58 F.3d 89
64 USLW 2062, 33 Collier Bankr.Cas.2d 1159,
Bankr. L. Rep. P 76,549
CEN-PEN CORPORATION, Plaintiff-Appellee,
v.
Walter E. HANSON; Loraine P. Hanson, Defendants-Appellants.
No. 94-2627.
United States Court of Appeals,
Fourth Circuit.
Argued May 5, 1995.
Decided June 22, 1995.
ARGUED: John Edwards Robins, Jr., John E. Robins, Jr. & Associates, P.C., Hampton, VA, for Appellants. Sheryl Lee Brindle, Alexander P. Smith & Associates, P.C., Norfolk, VA, for Appellee. ON BRIEF: Alexander P. Smith, Alexander P. Smith & Associates, P.C., Norfolk, VA, for Appellee.
Before WILKINSON and HAMILTON, Circuit Judges, and HEANEY, Senior Circuit Judge of the United States Court of Appeals for the Eighth Circuit, sitting by designation.

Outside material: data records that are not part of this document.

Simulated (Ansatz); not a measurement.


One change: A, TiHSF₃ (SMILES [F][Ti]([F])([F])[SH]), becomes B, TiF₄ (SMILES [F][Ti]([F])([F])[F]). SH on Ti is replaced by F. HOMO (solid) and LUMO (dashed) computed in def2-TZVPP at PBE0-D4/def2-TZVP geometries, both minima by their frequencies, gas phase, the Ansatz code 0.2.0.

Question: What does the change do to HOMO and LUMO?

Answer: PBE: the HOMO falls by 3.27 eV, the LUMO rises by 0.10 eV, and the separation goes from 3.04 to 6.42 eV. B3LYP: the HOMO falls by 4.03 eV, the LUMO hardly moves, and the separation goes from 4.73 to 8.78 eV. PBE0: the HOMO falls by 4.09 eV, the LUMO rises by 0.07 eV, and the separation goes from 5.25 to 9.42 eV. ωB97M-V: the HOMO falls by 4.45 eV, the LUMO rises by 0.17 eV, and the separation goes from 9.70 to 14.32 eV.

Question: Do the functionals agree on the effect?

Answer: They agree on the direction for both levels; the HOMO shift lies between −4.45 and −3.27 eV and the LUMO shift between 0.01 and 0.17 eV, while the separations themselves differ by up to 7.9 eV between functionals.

Affirmed by published opinion. Judge WILKINSON wrote the opinion, in which Judge HAMILTON joined. Senior Judge HEANEY wrote a dissenting opinion.OPINION
WILKINSON, Circuit Judge:
In this case we must address the effect of a bankruptcy court's confirmation of a Chapter 13 wage earner plan on a creditor's liens. Specifically, appellants contend that liens on their primary residence were avoided because the creditor received notice (by means of a copy of the proposed plan) that the underlying debt was being treated as unsecured but neither objected to confirmation of the plan nor filed a proof of its secured claim. Because we believe that appellants failed to take appropriate steps to avoid the creditor's liens, we hold that those liens survived confirmation. Accordingly, we affirm the judgment of the district court.
I.
From 1969 through 1985, appellants Walter and Loraine Hanson executed four promissory notes secured by deeds of trust on their Newport News residence. In 1985, the Hansons defaulted on the first two notes, thereby placing their residence at risk of foreclosure. In order to forestall foreclosure, the Hansons entered into a financing agreement with a non-party, Charles Carrithers, who was apparently acting on behalf of appellee Cen-Pen Corporation. Pursuant to this agreement, the Hansons executed a note in favor of Carrithers for approximately $58,000 plus interest; the agreement provided that Carrithers succeeded to the rights and remedies under the second and third deeds of trust.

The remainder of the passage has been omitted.